Allan C. Brownfeld, Editor
Special Interest Report
November - December 2004

With interfaith marriage a growing fact of life in the Jewish community, non-Orthodox rabbis are increasingly attempting to include non-Jewish relatives in life-cycle events, a new survey has found.  

The Forward, (Oct. 15, 2004) reports that the survey, titled “Rabbis and the Intermarried Family in the Jewish Community,” sponsored by the Jewish Outreach Institute, is based on interviews with Conservative, Reform, Reconstructionist and Jewish Renewal rabbis across the country. It suggested that issues involving intermarried couples do not end after the wedding, but continue throughout the family’s lifetime, including bar mitzvahs and funerals, said the institute’s director, Rabbi Kerry Olitzky.  

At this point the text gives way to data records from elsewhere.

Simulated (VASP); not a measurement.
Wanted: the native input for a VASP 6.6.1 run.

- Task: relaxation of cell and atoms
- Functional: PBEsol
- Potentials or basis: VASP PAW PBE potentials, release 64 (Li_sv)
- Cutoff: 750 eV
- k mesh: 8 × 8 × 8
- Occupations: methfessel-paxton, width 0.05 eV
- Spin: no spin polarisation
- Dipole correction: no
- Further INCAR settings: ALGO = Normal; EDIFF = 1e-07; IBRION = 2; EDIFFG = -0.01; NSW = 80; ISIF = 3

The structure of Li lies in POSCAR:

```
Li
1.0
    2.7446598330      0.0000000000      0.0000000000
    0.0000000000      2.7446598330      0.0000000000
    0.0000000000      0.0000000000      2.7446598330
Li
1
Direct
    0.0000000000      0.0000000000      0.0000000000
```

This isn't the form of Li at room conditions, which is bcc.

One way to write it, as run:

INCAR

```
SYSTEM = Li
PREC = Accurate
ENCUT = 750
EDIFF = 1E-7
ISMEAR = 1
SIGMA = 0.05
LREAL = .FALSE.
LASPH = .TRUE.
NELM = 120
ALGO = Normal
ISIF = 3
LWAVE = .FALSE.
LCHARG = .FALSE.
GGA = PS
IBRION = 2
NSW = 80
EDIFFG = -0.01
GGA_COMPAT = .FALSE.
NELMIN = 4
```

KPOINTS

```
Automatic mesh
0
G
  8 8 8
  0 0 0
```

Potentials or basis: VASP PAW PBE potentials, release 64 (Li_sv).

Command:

“The wedding and the question of rabbinic officiation is the beginning of the conversation, not the end,” said Olitzky, whose institute advocates increased communal outreach to intermarried families.  

“The study comes as one of the Jewish community’s most influential philanthropic leaders, Edgar Bronfman, is reportedly promising to launch a campaign to convince Jewish communal institutions to drop policies that alienate intermarried families,” reports The Forward.  

Bronfman, chairman of Hillel’s International Board of Governors and president of the World Jewish Congress, was recently quoted in London’s Jewish Chronicle as saying that the time has come for the Jewish community to abandon its fight against intermarriage, which he called “racist,” complaining that “the whole concept of Jewish peoplehood and the lines being pure, begins to sound a little like Nazism, meaning racism.”  

Bronfman reportedly derided the current communal attitude as “dated” and warned that “we can make an attempt to double the amount of Jews that there are, or we can irritate everybody who’s intermarried, and lose them all.”  

According to the new survey, Bronfman’s argument in favor of more liberal standards appears to be gaining ground. The report found that, even among the Conservative rabbis interviewed, significant numbers of respondents were willIng to include non-Jewish relatives in life cycle events. When asked if they would allow a non-Jewish parent to stand on the bimah, or stage, at a bar mitzvah or bat mitzvah ceremony, 75 percent of Conservative rabbis responded positively. Almost all Reform and Reconstructionist rabbis said said yes. “The great majority” of Conservative respondents ordained since 1980 would “extend that role to saying something from the bimah,” according to the survey.  

Sociologist Steven Bayme, national director of the American Jewish Committee’s contemporary life department, argued, that rabbis should not abandon the traditional Jewish communal preference for endogamy, or conversion before marriage, and criticized the push for more liberal standards. He said: “Outreach should not result in a transformation in Jewish values so that the age-old imperative of Jews marrying Jews gets muted in favor of neutrality toward intermarriage.”  

Others disagree. Chicago-area Reform Rabbi Sam Gordon, who has worked with intermarried couples for many years, says the study proves wrong those Jewish leaders who advocate writing off intermarried couples and “confirms that there are non-Jews actively wanting to be part of the Jewish community, including to be involved in synagogue life.”  

Rabbi Olitzky argued that with the National Jewish Population Survey study finding more than 1 million intermarried households in the Jewish community, it was vital for synagogues and other Jewish Institutions to adopt more liberal policies. “We want people to see interfaith marriage not as Jews marrying out but as non-Jews marrying in, and that is the rabbi’s role,” he said.